Ireland's Child Care Institutions during the 20th. Century. Fo'T: The most vivid and passionate stories - banished babies, cruel orphanages, old abuses of power - have concerned things that went unnoticed, or at least unarticulated, at the time. News has often had to be redefined, not as the latest sensation but as that which everybody knew all along yet could not say.
Tuesday, October 31, 2006
Brothers should be contrite by Mary Raftery
Primo Levi, the Italian writer who gave us probably the most compelling account of life and death in a German concentration camp, told of a recurring nightmare common among inmates. He and his fellow sufferers at Auschwitz dreamt of a time in the future when they were free and were trying to tell people of the horrors in the camps, of the depths of depravity to which human beings are capable of sinking. Despite their desperate efforts to be heard, no one would listen or believe. They cried out and people turned their backs. And this is indeed what happened to Levi himself. For over 10 years, publisher after publisher rejected If This Is a Man, his memoir of Auschwitz. It is now of course an undisputed classic of 20th century literature.
Last Tuesday, a remarkable book was launched in this country. As a manuscript, it lay undiscovered for almost half a century. Its author, Peter Tyrrell, had tragically committed suicide almost 40 years ago by setting himself alight on London's Hampstead Heath. Like Primo Levi, he was determined that people hear his tale of horror, and, like Levi, he was ignored and dismissed. Tyrrell is a rare phenomenon of post-Independence Ireland - he is a genuine hero. His memoir, Founded on Fear, was discovered recently by historian Diarmuid Whelan in the National Library among the papers of the late Senator Owen Sheehy-Skeffington.
It tells of the grinding poverty of his childhood in County Galway, and his removal at the age of eight to the industrial school at Letterfrack in Connemara. It also covers his subsequent years in the British army during the second World War. He was wounded and captured in 1945, and memorably describes his German prisoner-of-war camp as "heaven on earth" compared to Letterfrack. Tyrrell's account of the seven years of his childhood spent at the Christian Brothers' institution has a childlike directness, an absence of self-pity and a unique even-handedness which place his memoir among the most powerful of the genre.
Written in 1958, it is also the very earliest such account that we know of, and consequently a document of enormous historical significance. In a powerfully dispassionate manner, largely unburdened by any tone of moralising, he describes the appalling reality of life for a child at Letterfrack during the 1920s and 1930s. He tells of the savage and sadistic beatings administered by a number of Brothers - boys of all ages were usually attacked from behind, so they never knew when it was coming. They were hit repeatedly, often up to 20 times, on the head and back at full force with a variety of weapons, from hefty sticks and leathers to thick rubber strips reinforced with metal wire.

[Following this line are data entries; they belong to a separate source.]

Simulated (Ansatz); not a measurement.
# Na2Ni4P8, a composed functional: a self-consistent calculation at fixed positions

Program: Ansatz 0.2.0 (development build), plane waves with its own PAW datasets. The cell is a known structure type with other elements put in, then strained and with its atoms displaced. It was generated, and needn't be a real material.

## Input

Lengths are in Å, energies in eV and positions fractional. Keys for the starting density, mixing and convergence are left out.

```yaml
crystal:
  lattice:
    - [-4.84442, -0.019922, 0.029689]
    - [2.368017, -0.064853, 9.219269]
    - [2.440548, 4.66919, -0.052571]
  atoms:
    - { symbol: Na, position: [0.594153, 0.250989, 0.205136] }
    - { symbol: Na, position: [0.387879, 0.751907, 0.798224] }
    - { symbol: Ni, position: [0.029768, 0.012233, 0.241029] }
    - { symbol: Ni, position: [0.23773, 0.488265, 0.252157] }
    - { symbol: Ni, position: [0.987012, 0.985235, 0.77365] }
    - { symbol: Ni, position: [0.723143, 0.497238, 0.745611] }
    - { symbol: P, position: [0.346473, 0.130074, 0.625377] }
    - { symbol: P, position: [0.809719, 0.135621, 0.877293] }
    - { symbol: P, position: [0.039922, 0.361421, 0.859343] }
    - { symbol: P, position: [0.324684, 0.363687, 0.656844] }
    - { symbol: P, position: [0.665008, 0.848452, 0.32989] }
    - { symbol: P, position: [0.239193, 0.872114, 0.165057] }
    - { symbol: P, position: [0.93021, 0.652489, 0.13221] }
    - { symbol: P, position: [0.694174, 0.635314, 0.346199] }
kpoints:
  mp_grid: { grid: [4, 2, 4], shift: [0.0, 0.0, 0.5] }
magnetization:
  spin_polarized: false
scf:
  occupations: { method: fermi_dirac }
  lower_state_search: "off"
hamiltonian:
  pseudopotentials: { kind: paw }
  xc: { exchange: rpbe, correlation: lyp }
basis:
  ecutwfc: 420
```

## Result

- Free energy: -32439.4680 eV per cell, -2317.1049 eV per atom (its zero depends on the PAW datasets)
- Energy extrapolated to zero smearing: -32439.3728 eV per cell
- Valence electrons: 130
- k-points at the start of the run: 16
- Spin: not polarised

Tyrrell recounts the systematic destruction of little boys, his mates, as they are literally in some cases driven mad by the endless torture they experience. On one occasion, his own arm was broken during an attack and he was ordered to tell the doctor that he had fallen down the stairs. Founded on Fear is also a rich and detailed account of daily life in Letterfrack, with all its incomprehensible contradictions. Tyrrell talks about how the Brothers completely changed personality on Christmas Day, playing and joking with the boys in the friendliest fashion. He describes outings arranged by Brothers who went to great lengths to ensure that the children enjoyed themselves. He also refers to Brothers who did not beat the children - by no means all were cruel and vicious. In short, he does not shy away from the oddly schizophrenic nature of these places.
It is this fair-mindedness which has been highlighted by the Christian Brothers in their statement about Tyrrell's book this week. In an unusual step, they have commented favourably on the memoir, and have taken the opportunity both to apologise unreservedly to victims of similar abuse and to acknowledge publicly their failings when during the 1950s Tyrrell himself came to confront them with their abuse of children. It was an extraordinarily brave action on his part. He was concerned that children might be still suffering from such cruelty at their institutions and he wanted it stopped. The Brothers, however, refused to listen. Documents supplied to the Child Abuse Commission show that their primary concern was that he might try to blackmail them.
Today, many of those abused at Christian Brother institutions during the very years when Peter Tyrrell was seeking to expose it have been deeply hurt by what they perceive as the Brothers' continuing denial of their responsibility for such widespread crimes against children. In this context, it is important to acknowledge the honesty of the Christian Brothers' statement accepting the validity of Peter Tyrrell's memoir. It is their most generous public utterance to date. It is all that he asked for when he was alive. Even now, so many years after his despairing suicide, it is still not too late to express such sincere contrition.